In recent years, a number of Australian universities have expanded into international markets (particularly in South-East Asia), usually utilizing a strategic alliance with an existing local college. But strategic alliances are designed to provide mutual benefits, is this the case here?
Australian universities are faced with a mature education market in Australia. While there are changes in preferences for the types of courses and their delivery, essentially the number of students undertaking tertiary studies is fairly stable.
As a result, the fast-growing economies in South-East Asia are very attractive to these established universities. As we know, many international students come to Australia to study, but there are also substantial opportunities in directly offering the programs in these countries.
Strategic alliances have been a popular entry strategy for these expanding universities. Typically they seek out an established tertiary college that is well located, has reasonably good facilities, and has an organized administration and management system, as well as access to suitable teaching staff.
The Australian university will provide their course materials for the local instructors to deliver. Occasionally the university will provide an Australian lecturer to conduct programs or to oversee teaching quality.

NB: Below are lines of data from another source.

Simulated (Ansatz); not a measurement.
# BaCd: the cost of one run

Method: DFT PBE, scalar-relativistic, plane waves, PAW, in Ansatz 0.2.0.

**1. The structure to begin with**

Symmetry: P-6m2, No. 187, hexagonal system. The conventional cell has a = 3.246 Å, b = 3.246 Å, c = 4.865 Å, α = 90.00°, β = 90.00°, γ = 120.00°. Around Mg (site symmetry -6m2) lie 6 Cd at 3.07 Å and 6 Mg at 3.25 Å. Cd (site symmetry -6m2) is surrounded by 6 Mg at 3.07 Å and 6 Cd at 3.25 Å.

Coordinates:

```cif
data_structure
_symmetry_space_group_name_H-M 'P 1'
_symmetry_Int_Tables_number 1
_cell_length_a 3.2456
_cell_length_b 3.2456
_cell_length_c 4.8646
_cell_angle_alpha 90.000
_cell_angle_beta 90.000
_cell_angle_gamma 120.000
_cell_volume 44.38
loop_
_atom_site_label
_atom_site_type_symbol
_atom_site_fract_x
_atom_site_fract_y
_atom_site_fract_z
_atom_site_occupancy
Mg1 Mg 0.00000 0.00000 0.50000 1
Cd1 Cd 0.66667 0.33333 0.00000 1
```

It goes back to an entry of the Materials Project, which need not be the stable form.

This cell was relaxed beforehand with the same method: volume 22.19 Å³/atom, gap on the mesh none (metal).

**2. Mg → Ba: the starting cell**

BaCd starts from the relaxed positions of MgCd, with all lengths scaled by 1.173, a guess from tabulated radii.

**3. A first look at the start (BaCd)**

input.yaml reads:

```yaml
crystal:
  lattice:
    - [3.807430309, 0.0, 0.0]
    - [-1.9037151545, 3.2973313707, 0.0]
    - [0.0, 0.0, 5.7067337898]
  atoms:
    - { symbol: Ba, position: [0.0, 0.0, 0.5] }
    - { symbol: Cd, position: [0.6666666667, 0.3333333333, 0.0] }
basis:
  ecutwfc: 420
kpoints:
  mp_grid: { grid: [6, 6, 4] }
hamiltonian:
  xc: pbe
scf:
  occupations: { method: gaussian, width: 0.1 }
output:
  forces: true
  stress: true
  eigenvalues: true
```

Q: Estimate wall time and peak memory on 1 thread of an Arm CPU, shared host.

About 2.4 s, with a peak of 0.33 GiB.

At the end of the program, the students will receive a degree from a recognized Australian university, which is usually quite prestigious for the graduates.
Fees are charged on a standard per subject basis and the Australian university and the local college split the income on a pre-determined basis.
- Identify the benefits of these strategic alliances to both parties.
- What are the major risks for both these parties?
- What selection criteria should each party consider prior to entering into the alliance?
- Why have these arrangements/alliances proved relatively popular with the target market?